Including all engineers in the strategic conversation will make development more intentful. This pays dividends in operation when things break. Even without needing to understand the details of the AI-written code, each engineer can tackle things on a higher level, mitigating the effect of the problem on the intended outcome of the service.
They’ll know what your users care about and how to leverage AI to quickly bring back functionality. SRE/DevOps best practices, like feature flagging to delineate sections of code and SLOs, are also essential to making these higher-level fixes.
Investing more in the incident response process is also an effective way to mitigate AI risk. If you’re dealing with incidents more often, sometimes with brand-new causes and challenges, you won’t want to be bogged down with any toil in fixing them.
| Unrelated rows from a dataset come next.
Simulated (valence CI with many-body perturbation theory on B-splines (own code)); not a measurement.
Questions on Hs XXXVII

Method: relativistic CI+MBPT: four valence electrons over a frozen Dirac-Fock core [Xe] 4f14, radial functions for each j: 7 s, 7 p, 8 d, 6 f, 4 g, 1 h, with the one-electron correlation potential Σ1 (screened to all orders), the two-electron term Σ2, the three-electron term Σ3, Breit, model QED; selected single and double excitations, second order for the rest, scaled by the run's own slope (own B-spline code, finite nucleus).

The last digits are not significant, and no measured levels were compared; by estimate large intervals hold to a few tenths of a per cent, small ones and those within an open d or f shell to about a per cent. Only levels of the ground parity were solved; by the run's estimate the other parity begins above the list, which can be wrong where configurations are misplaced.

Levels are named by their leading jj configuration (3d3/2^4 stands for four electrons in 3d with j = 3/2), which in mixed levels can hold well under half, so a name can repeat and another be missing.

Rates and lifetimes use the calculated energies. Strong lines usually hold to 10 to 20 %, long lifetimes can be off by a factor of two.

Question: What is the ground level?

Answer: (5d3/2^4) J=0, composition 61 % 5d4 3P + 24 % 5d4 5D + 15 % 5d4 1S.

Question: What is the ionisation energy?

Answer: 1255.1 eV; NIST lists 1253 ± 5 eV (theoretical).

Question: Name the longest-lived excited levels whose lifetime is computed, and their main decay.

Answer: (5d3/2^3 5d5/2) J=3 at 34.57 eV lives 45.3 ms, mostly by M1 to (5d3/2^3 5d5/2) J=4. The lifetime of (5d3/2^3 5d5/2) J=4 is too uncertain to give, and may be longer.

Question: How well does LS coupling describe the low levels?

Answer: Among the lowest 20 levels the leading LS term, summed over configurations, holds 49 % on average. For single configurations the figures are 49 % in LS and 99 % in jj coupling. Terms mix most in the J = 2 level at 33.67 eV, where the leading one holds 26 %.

You need to have universal processes in place for identifying and triaging new incidents, bringing together the right team and distributing work, and, most importantly, learning after the incident. This will make things smooth and consistent, even when thrown an AI curveball. AI can help in your response too, making ad-hoc testing scripts, summarizing long log files, and more.
Join the AI Revolution, Reliably
AI provides an unprecedented opportunity to accelerate development velocity and explore new ideas. However, huge outage costs and public backlash has proven that nothing is worth sacrificing reliability. Getting the best of both worlds means investing in people just as much as AI.